Photo: QCF/Paumer/Kåre Dehlie Thorstad










20.04.2016 @ 18:11 Posted by Emil Axelgaard

One day after his frustrating defeat, Mark Cavendish (Dimension Data) finally returned to his winning ways when he finished off an excellent Dimension Data performance on stage 2 of the Tour of Croatia. After a great lead-out from Mark Renshaw, he easily held off Giacomo Nizzolo (Trek) and Renshaw even made it two riders from the team on the podium. Cavendish also took the overall lead.


By winning a stage and the overall at the Tour of Qatar, Mark Cavendish got his Dimension Data career of the best possible start but since then the Brit has had a bit of a drought. With a big focus on the track in February and early March, he was not at his usual level in Tirreno-Adriatico and Milan-Sanremo and he admitted that he felt a bit under pressure to deliver some results soon.


He came up short in a very close battle with Marcel Kittel at Scheldeprijs and proved that his form is great when he rode to 30th in Paris-Roubaix. Hence, he was expected to rule the bunch sprints in this week’s Tour of Croatia.
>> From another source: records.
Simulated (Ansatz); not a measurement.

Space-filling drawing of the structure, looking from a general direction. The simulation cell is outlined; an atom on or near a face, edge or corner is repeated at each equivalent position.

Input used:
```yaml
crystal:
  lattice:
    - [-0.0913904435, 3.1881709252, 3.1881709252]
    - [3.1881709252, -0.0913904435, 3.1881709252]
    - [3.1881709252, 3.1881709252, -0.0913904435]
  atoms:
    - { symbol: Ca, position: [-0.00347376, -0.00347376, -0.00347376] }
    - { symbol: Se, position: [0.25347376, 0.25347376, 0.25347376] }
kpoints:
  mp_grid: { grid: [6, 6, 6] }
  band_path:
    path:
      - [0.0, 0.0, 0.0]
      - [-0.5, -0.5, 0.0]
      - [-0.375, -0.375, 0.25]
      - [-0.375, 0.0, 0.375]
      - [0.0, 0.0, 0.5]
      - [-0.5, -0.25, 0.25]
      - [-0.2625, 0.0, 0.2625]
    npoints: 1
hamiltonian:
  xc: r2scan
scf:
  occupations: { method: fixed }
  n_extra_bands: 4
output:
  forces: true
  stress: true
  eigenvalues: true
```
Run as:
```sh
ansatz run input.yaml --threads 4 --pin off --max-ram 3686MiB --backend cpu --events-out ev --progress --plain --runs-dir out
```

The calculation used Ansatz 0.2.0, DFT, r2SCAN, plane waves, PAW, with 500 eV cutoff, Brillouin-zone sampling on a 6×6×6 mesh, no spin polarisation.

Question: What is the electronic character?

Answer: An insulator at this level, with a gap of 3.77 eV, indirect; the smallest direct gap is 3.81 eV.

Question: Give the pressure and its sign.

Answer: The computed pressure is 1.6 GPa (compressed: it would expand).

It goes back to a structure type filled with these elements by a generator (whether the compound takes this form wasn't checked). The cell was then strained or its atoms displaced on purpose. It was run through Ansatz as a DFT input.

However, Cavendish got the race off to a frustrating start as he was beaten into second by Giacomo Nizzolo (Trek) in the opening stage. The technical finale made it impossible for him to ever do the sprint and that left him with just two more chances in the Croatian race.


Today he finally took his third win for his team when he got his revenge in the mammoth 240km second stage. Unlike yesterday, he did nothing wrong in the finale, staying on Mark Renshaw’s wheel when the Australian finished off an excellent Dimension Data showing by delivering his British teammate to victory.


After yesterday’s 230km stage, the riders faced another brutally long day in the saddle as they covered 240km from NP Plitvice to Split. The lumpy first half included two categorized climbs but as the second half was descending and flat, a bunch sprint was expected.


The riders had great sunshine when they gathered for the start. Only Davide Vigano (Androni) was absent as they headed out for the neutral ride.


Like yesterday, it was a very fast start to the stage and it took a long time for the break to be formed. An 8-rider group with Adam Stachowiak (Verva) looked promising at the 25km mark but they were brought back. Things were still together in the first intermediate sprint which was won by Nicola Ruffoni (Bardiani) who beat Mark Renshaw and Niolay Trusov (Tinkoff) into the minor positions


Instead, Lukasz Bodnar (Verva), Nicola Boem (Bardiani), Kevin De Mesmaeker (Novo Nordisk), Joshua Hunt (ONE), Aviv Yechzkel (Cycling Academy) and Johannes Schinnagel (Felbermayr) escaped and they quickly got an advantage of 3 minutes. After 70km, they had pushed it out to 4.30 and it was even five minutes at the 110km mark. Meanwhile, De Mesmaeker beat Boem and Hunt in the first KOM sprint.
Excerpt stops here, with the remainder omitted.